A six-time Pro Bowler and Cowboys Ring of Honor member, former running back Don Perkins died at the age of 84, the team announced Thursday.
"We were all deeply saddened by the passing of Don Perkins. As one of the first players to sign with the Dallas Cowboys, Don was a man who set the standard for future generations of Cowboys running backs," the team said in a statement. "He laid the foundation for the strong history of the position in Dallas, and it is a true testament to his skill, ability and versatility that he is still the fourth-leading rusher in franchise history to this date. He was a true family man, a pillar of his community, a well-deserved Ring of Honor member and a selfless teammate. Our condolences and deepest sympathy go out to Don's family, friends and loved ones."
Perkins played eight years for the Cowboys from 1961-68, earning Pro Bowl honors in all but two seasons and receiving an All-Pro nod after a 1962 campaign in which he rushed for 945 yards -- his best as a professional.
The shifty, 5-foot-10 running back first made a name for himself at the University of New Mexico. Perkins was a two-time All-Skyline Conference selection and finished his collegiate career with 3,466 all-purpose yards. He led the nation in kick return average with 34.7 yards per return in 1959.
The Lobos later retired Perkins' No. 43 jersey.
Initially a draftee of the Baltimore Colts in 1960, Perkins instead joined the Cowboys in the franchise's second season of existence and formed Dallas' first truly fearsome QB-RB duo with Don Meredith -- a pairing that preceded the likes of Roger Staubach and Tony Dorsett, Troy Aikman and Emmitt Smith and most recently, Dak Prescott and Ezekiel Elliott.
He went on to lay the foundation for the dominant Cowboys teams of the late 1960s into the 1970s. In Perkins' final three seasons in Dallas, the team won 31 games and twice fell a win short of a Super Bowl berth.

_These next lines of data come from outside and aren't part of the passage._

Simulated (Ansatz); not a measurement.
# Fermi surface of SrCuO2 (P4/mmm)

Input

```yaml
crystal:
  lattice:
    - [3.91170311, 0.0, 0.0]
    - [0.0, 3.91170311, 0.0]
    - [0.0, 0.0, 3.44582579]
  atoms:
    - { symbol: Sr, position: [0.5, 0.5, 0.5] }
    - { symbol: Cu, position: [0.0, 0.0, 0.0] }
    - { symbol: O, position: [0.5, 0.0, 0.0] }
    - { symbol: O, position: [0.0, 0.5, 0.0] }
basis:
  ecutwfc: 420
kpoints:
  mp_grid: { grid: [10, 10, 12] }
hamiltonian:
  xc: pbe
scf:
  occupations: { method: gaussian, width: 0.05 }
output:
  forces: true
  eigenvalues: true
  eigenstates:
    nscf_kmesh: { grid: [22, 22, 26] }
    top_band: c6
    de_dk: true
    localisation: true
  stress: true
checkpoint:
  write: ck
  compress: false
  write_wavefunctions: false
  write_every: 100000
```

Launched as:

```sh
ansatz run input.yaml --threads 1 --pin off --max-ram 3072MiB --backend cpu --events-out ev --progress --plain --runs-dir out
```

Perkins finished his career with 1,500 carries for 6,217 rushing yards and 42 touchdowns, and another 1,310 receiving yards and three scores on 146 receptions.
The Cowboys inducted Perkins into their Ring of Honor alongside Meredith in 1976. The stalwarts of the 1960s Dallas offense were the second and third players to receive the honor.
Perkins remains the Cowboys' No. 4 all-time rushing yards leader behind Smith, Dorsett and Elliott, and he ranks fifth in rushing TDs.